Correlated random effects

Dear community,

I would like to ask about what seems to be a problem that I am experiencing in fitting a brms model to count data. The model specification below results in a fit with a relatively low ESS (~1000-1200) given 4000 post-warmup iterations. This appears to have to do with the fact that the by-subject random slopes for c_gram are heavily correlated with each other. (R>.95). Incidentally, the random slopes also show a strong negative correlation with the fixed effect for c_gram.
Is this expected behavior under some circumstances, or did I miss something about the specification of my model?
I attach the data here acc_data.csv (587 Bytes)

fit <- brm( Nyes|trials(Ntotal) ~ 1 + c_gram + (c_gram + 1|1|subject), 
               data = df, family = binomial(),
               iter = 2000, chains = 4, cores = 4, seed = 1234  )

The code below displays the correlation coefficients.

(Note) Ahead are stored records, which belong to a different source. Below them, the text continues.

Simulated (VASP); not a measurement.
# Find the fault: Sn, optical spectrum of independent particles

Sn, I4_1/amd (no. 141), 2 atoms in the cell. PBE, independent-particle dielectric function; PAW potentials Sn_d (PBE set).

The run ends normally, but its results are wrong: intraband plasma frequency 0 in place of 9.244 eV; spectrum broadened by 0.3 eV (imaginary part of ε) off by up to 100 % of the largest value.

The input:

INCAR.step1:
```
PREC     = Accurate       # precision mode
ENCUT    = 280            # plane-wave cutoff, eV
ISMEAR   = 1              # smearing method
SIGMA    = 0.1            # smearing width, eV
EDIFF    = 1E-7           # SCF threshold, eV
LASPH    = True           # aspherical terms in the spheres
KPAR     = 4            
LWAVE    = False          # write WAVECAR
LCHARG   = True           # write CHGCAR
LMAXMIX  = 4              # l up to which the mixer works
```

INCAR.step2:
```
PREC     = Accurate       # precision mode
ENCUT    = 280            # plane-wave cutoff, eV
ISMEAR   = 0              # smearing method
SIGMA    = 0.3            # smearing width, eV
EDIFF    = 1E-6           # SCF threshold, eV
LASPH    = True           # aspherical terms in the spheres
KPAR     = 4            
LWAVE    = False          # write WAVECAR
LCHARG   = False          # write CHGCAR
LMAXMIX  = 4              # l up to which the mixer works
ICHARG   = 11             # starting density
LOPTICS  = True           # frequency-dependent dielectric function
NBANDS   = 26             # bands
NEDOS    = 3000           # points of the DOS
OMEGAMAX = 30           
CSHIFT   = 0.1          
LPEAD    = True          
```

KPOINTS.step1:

cor_z <- posterior_samples(fit) %>% cor() %>% as.data.frame()
cor_z[lower.tri(cor_z, diag = T)] <- NA
cor_z %<>% cbind(., name_a=rownames(.))
cor_z %<>% tidyr::pivot_longer(-name_a, names_to = "name_b", values_to = "r")
cor_z %<>% subset(!is.na(r))
cor_z %<>% arrange(desc(r))

# correlation coefficients between random slopes are >0.95
head(cor_z)
# correlation coefficients between random slopes and the fixed effect are <-0.95
tail(cor_z)

I fitted the model on Linux, using R 4.0.0, brms version 2.12.9.

ESS of 1000 doesn’t seem that bad offhand. Are you getting rhat or treedepth warnings?

You could try fitting the model with a dense metric. So that’d be add control = list(metric = dense_e) to your brm call. This can help with linear correlations, though it won’t help with non-linear ones. Also make sure your rstan is up to date (2.19 should be fine).

2 Likes

I would think the behavior of high correlations is not unexpected in multilevel models and can very well happen. At least, I don’t see an immediate problem in your model.

3 Likes

Thank you. I’ll give this a try.

The ESS is indeed not too bad in this particular case. I probably should have mentioned that this is a substantially simplified version of the actual model I am fitting, which is non-linear and has a couple more parameters. The result is that in the full model, the ESS is ~10-50 with 8000 iterations, and sampling is super-slow.

1 Like

Thank you. I didn’t realize that this is expected in multilevel models. Could you possibly point me to any literature where this phenomenon is discussed?
I’d like to understand what aspect of the data determines the degree of correlation between (a) random slopes on the one hand, and (b) random slopes and the corresponding fixed effect on the other hand.